So what are rules? One of the dictionary definitions is 'the customary or normal circumstances, occurrences, manner, practise, quality etc' Essentially we go through life following these types of rules, work hard at school, work hard at university, find a good job, be loyal & work hard at work, working hard is a somewhat recurring theme.
But what happens when you don't want to follow these rules anymore?
This is not a tale of epic proportions or of great significance, it is a simple story about going against the grain & following your gut. I have a nice job, I work with a lovely team of people, I like the products we make, but ultimately I have been doing the same thing for years & I've grown bored...so bored I've actually had visions of throwing my laptop across the office & flouncing out in dramatic style. I appreciate you may be thinking, stop whinging, do you not know we're in a recession, you're lucky to have a job! But as most of us spend more time at work than with our families, should we have to accept being unhappy at work?
So what did I do?
I quit my job.
I have no new job.
Or as the response of most people I've told has been, wow you're brave, r.e. crazy woman, do you not know we're in recession yada yada yada...
It wasn't a rash decision, (unlike someone I know who shall remain nameless who posted a resignation letter through their boss' door at 10pm then never went back!) I have thought of nothing else for weeks. However the relief I feel having now made my choice is unreal, even my work colleagues have noticed a difference, which makes me wonder just HOW uptight & unbearable I'd been at work?
My gut was telling me it was time to go & bugger me it's probably right...again! This isn't the first tricky (slightly reckless) decision I've ever made, when I was 20 I left a good job to go back to uni & complete my degree, when I was 27 I left my first marketing job with no where to go. At the time there were people around me who said I was making bad decisions that I would live to regret. One particularly supportive boss suggested as a result of my decision I would be, & I quote 'unemployable'. Both worked out fine & led me to where I am now, so at 33 making another significant change, I just have to trust that there's no reason why it won't be ok this time too.

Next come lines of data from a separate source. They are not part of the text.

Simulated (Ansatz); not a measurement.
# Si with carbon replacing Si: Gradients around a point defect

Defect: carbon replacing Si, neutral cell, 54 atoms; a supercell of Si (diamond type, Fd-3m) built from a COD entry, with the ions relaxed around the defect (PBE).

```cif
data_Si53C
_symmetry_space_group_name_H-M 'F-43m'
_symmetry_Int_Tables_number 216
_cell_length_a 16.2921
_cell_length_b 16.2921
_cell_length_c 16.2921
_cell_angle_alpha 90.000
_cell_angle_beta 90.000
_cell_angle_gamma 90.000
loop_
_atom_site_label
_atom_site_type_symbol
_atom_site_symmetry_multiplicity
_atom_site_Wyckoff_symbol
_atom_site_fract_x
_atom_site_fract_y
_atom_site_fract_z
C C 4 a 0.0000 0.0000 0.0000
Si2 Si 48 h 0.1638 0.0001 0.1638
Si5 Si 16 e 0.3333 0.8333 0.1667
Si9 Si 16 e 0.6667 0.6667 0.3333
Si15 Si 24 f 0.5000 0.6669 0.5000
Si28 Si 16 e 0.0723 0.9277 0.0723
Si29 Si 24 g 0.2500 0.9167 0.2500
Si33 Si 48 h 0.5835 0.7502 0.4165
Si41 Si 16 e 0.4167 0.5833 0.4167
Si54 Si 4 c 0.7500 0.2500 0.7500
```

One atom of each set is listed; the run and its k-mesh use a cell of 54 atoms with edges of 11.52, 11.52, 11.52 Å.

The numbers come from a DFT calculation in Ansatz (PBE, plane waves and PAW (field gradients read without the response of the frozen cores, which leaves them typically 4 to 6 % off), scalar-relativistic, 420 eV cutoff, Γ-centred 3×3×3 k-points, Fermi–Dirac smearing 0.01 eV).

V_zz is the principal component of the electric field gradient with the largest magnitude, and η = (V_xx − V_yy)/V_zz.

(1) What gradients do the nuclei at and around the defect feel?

So to the title of this post, it's a quote from Katharine Hepburn, 'If you obey all the rules, you miss all the fun'.
That kind of sums it up for me, I haven't followed the rules, this isn't what people expected me to do, but I'm excited for the future, it's fun not knowing what is coming next. I feel like a cloud has lifted & after a stress induced baking hiatus, Ive even made some cookies!
The moral of my story, follow your gut & don't feel you have to do what people expect of you. For me, it's onwards with the job search! (I'm an experienced Group Brand Manager with strong commercial experience in case anyone is wondering!?) That said with 5 years working for a coffee brand, there's always Cafe Nero or maybe I'll finally get round to opening a cafe of my own? The world is my lobster!